THE LAST DITCH An Englishman returned after twenty years abroad blogs about liberty in Britain
Truth, morals and democracy
Two disappointing conversations

Their ideology is envy and their policy is theft

In comfortable, middle-class West London I am surrounded by the smug. The local websites recently erupted in prissy anger, for example, at the notion that the site of a local scrap yard (I am surprised we still have one) is to be redeveloped as apartments. "It's not green" or "it should be social housing", mewl the ninnies, when the truth is that it's their precious house values they fear for. To hell, then, they think (but don't say) with the young people of London, few of whom can aspire to buy a home when the average price is 12 times the average earnings. Let them live like students (or in council housing) for the foreseeable future.

This preachy hypocrisy; this show of being concerned about the greater good when actually being more selfish that would be tenable for anyone driven by the market, is perhaps the most irritating thing about my neighbours. Would that it were the only thing.

All of them are left-wing of course. Even the Conservatives. I briefly rejoined the party I left when Mrs Thatcher was betrayed, only to leave again when I found myself in company with people to the left of any Labour government we have so far endured. Their babbling about identity politics (playing into the hands of the Left in its quest to divide and rule) was bad enough, but the final straw was to hear them talk about rent controls and caps on the sale price of land for development. What is the point of a Conservative Party that neither respects equality before the law (the basis of justice), nor private property (the basis of economic civilisation) nor presses for a freer market (the basis of prosperity) at every opportunity? If you think the state knows better then join the Labour Party, which at least is honest about it. Its members are economically-illiterate and ethically deficient, but they are not hypocrites.

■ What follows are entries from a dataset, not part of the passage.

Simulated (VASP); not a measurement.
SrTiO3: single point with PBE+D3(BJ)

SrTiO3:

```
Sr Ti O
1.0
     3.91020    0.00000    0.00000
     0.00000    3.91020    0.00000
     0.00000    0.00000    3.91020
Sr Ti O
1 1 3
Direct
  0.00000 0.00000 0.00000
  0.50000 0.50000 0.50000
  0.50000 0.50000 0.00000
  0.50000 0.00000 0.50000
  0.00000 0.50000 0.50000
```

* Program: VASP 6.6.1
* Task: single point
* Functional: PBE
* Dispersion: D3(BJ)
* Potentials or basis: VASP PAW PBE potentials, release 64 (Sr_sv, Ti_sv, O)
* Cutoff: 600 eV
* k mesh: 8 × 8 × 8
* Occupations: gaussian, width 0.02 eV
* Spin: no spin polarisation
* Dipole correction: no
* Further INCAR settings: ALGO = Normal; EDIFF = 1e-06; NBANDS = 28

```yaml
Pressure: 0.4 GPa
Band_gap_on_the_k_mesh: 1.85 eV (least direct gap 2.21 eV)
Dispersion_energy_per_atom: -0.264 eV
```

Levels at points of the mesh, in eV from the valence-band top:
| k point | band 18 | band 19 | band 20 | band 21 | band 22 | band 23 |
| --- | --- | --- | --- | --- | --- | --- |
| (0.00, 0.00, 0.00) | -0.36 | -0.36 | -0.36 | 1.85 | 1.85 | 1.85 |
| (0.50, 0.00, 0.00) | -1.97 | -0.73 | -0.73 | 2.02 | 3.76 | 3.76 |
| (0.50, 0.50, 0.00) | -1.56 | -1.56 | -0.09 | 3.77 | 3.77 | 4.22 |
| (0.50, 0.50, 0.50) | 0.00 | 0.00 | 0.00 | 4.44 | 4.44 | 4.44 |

I would rather drink with a man or woman who tells me openly that they would seize ownership of private schools (socialism) than with someone who would leave them in private hands but direct their use to state ends (fascism, and now – apparently – Toryism). Both are Socialists. Both are wicked and wrong but at least the Labourites are not hypocrites (except of course when they send their own children to private schools). Once they know you are their ideological enemy, they are actually refreshingly open in their hatreds and very clear about wanting to use state violence on you.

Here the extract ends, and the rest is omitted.